Pre-requisites
Idea about Artificial Neural Networks, good if you have familiarity with the ideas of supervised learning, logistic regression, gradient descent, SVM-based classification, k-means clustering, kernel tricks like KPCA, etc.
Motivation
Deep neural networks (DNNs) trained via backpropagation were recently shown to perform well on image classification tasks with lakhs of training images and lot of categories. The feature representation learned by these networks achieves state-of-the-art performance not only on the classification task for which the network was trained, but also on various other visual recognition tasks, for example: classification on various dataset; scene recognition, etc. This capability to generalize to new datasets makes supervised CNN (Convolutional Neural Networks) training an attractive approach for generic visual feature learning.
What is Deep Learning / What makes it “deep”1?

- 
    1 million parameters 
- 
    10 mil images 
- 
    10 layers!! 
That’s what makes it “deep”!
Deep learning methods aim at learning feature hierarchies with features from higher levels of the hierarchy formed by the composition of lower level features. For image classification tasks, the most effective deep networks used nowadays are the Convolutional Neural Networks (others include corrNets, restricted Boltzmann machines, Recurrent Neural Networks, etc.).
Image Classification with CNNs
Each CNN has its own architecture - convolution layers, pooling layers (max pooling, weighted mean pooling, etc), fully connected layers et al.
Three methods of training using a Conv Net:
- 
    Supervised 
- 
    Unsupervised 
- 
    Reinforcement 

The most common method is to learn the network using a huge set of training images. This approach is called the supervised learning of the network. To learn the network implied learning the filters in the convolution layer (filters are also called weights)
It involves 2 phases - Training run and a accuracy testing run
1) Training run: Pick a CNN architecture -> Input a million training images spanning all categories -> One or days of GPU computation
2) Accuracy testing: If the accuracy is bad, fix the training set, tweak the training parameters -> do it again
CNN learnt with supervised learning give a high accuracy for classification tasks and the same network can be used for other tasks too, like scene detection.
Introduction of discriminative Unsupervised learning in Neural Networks
The downside of supervised training is the need for expensive labeling, as the amount of required labeled samples grows quickly the larger the model gets. For this reason, unsupervised learning remains an appealing paradigm, since it can make use of raw unlabeled images and videos. Furthermore, on vision tasks outside classification it is not even certain whether training based on object class labels is advantageous. For example, recent results show that it outperforms supervised feature learning also on descriptor matching.
In Unsupervised learning, the filter (or weights) are not learnt directly from the training images. Sometimes, a predefined set of filters is chosen - best example being the Gabor filters - or the filters are extracted from the images ‘patches’ with some processing done on them.

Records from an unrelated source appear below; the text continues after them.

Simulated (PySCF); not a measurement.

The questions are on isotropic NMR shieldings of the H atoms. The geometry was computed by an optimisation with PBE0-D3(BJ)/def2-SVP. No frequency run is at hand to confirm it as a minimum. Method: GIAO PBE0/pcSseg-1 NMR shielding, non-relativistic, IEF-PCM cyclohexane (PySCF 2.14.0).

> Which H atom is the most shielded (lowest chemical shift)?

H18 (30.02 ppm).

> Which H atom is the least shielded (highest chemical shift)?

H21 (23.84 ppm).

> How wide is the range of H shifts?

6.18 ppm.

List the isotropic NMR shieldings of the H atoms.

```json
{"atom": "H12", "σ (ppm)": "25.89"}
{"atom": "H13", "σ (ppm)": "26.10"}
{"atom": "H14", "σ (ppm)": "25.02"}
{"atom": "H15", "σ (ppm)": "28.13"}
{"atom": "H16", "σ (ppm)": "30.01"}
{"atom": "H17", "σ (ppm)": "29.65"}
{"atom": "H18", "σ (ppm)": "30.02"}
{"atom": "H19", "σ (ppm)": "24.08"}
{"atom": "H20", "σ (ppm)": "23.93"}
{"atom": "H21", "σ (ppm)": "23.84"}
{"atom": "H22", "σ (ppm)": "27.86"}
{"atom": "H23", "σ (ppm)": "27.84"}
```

fig: MNIST dataset classification using k-means clustering
A common framework used in unsupervised feature learning is 2 :
- 
    Extract random patches from unlabeled training images. 
- 
    Apply a pre-processing stage to the patches. 
- 
    Learn a feature-mapping using an unsupervised learning algorithm. 
Given the learned feature mapping and a set of labeled training images we can then perform feature extraction and classification:
- 
    Extract features from equally spaced sub-patches covering the input image. 
- 
    Pool features together over regions of the input image to reduce the number of feature values. 
- 
    Train a classifier to predict the labels given the feature vectors. 
Conclusion
Image classification results can be hugely increased using some preprocessing (can be anything depending on the application). It is common practice to perform several simple normalization steps before attempting to generate features from data. In Unsupervised feature extraction, there are also some tricks like the ‘kernel trick’ which can improve the classification results.
The feature vector length can always be reduced using some fully connected layers in the network. This can help speed-up the classification, but must be used carefully as to not compromise the accuracy. Much future work is going on in the direction of using unsupervised or semi-supervised neural networks, since as of now they are not very scalable.
Deep learning, CNNs, corrNets, etc are THE most active fields in data analytics. And I believe can be learnt only through experimentation! So feel free to explore this ocean of deep learning! Enjoy!
Regards,
Yash Bhalgat.
[1]: deep learning for image classification - Nvidia. 2015. 15 May.
[2]: Coates, A. “An Analysis of Single-Layer Networks in Unsupervised Feature Learning.” 2011.